When you are buying a home, you might hear the terms modular homes, manufactured homes and site built homes. It's important to understand how they all differ, no matter whether you are purchasing an existing house or plan to build on land that is subject to restrictions. The differences can affect a home's price and its resale value, and even dictate whether or not it can be built on your land.
They are constructed entirely at the building site.
They conform to all state, local or regional codes where the house is located.
Often called 'stick-built' houses.
A well-built, cared for site-built home generally increases in value over time, although its location plays a key role in value.
Modular homes are built in sections at a factory.
Modular homes are built to conform to all state, local or regional building codes at their destinations.
Sections are transported to the building site on truck beds, then joined together by local contractors.
Local building inspectors check to make sure a modular home's structure meets requirements and that all finish work is done properly.
Modular homes are sometimes less expensive per square foot than site built houses.
A well-built modular home should have the same longevity as its site-built counterpart, increasing in value over time.
Formerly referred to as mobile homes or trailers, but with many more style options than in the past.
Manufactured houses are built in a factory.
They conform to a Federal building code, called the HUD code, rather than to building codes at their destinations.

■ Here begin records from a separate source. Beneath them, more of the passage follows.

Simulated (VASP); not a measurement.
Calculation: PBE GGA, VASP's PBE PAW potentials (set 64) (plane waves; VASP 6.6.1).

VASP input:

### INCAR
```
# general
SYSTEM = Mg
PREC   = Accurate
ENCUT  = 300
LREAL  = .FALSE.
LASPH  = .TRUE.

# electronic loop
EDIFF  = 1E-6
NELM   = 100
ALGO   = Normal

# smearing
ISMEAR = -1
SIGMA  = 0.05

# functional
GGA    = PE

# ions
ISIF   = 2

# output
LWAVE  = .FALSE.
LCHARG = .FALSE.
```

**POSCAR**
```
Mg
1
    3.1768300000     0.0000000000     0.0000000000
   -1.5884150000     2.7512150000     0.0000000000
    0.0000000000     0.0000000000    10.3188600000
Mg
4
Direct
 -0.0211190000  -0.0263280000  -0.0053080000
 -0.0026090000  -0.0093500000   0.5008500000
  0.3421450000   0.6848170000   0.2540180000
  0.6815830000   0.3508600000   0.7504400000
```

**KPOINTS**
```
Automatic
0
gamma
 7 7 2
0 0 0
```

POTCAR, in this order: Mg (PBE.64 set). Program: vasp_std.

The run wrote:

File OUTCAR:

Manufactured homes are built on a non-removable steel chassis.
Sections are transported to the building site on their own wheels.
Multi-part manufactured units are joined at their destination.
Segments are not always placed on a permanent foundation, making them more difficult to re-finance.
Building inspectors check the work done locally (electric hook up, etc.) but are not required to approve the structure.
Manufactured housing is generally less expensive than site built and modular homes.
Manufactured homes sometimes decrease in value over time.
Communities generally have no restrictions against traditional, site built homes. Many housing developments do set minimum size requirements and stipulate you must build a house that conforms to published restrictive covenants or be approved by an architectural review committee.
Most developments allow modular homes. Some do not, but in those cases the restrictions seem to have been imposed because of an ongoing confusion about the differences between modular homes and manufactured homes.
Restrictive covenants and deed restrictions often exclude manufactured homes.
Investigate the deed restrictions thoroughly before purchasing land for any type of new home.